Monday, Mar. 12, 1934
Sprague to Directing Classes
In a huff last autumn. Professor Oliver Mitchell Wentworth Sprague resigned as money adviser to the Treasury. Since then he has returned to his chair at the Harvard Business School, has been retained as foreign exchange and trade adviser to General Motors Export Co. and has attempted to create "an aroused and organized public opinion," which he said was the only "defense from a drift into unrestrained inflation." Most conservative businessmen regarded him as their best friend and stoutest ally. Last week they were shocked and startled when Professor Sprague turned around and let fly at them because they "were not ready to take risks."
"I am not nearly as critical of the Administration as I am of a large proportion of the business executives of this country," said Dr. Sprague. "When businessmen go to Washington they talk of unfair competition and chiselers. They are too greedy and magnify their own difficulties and interests. . . .

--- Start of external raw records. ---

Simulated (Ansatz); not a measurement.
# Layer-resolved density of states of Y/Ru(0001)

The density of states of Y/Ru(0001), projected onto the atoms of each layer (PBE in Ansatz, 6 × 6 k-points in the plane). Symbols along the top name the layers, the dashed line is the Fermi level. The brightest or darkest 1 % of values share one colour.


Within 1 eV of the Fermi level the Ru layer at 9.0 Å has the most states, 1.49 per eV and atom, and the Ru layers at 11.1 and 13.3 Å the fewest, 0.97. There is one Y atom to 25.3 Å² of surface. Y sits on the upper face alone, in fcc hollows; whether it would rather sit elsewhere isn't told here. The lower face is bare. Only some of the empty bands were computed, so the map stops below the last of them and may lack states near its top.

"We will get out of this depression, as I see it, only if business is sufficiently enterprising in the next year, even in spite of the faulty policies of the NRA and the CWA, to absorb an increasing number of unemployed wage earners. After all, unemployment is the result of errors in judgment made by ourselves, the directing classes. . . .
"Business should strive to secure larger volume and more stable profits instead of attempting to raise the price level. . . . A choice must be made between the retention of a considerable amount of competition . . . or a very large measure of Government control. If we have a recession again such as we had last September and October, there is no doubt that our rulers will ask for even more extensive powers."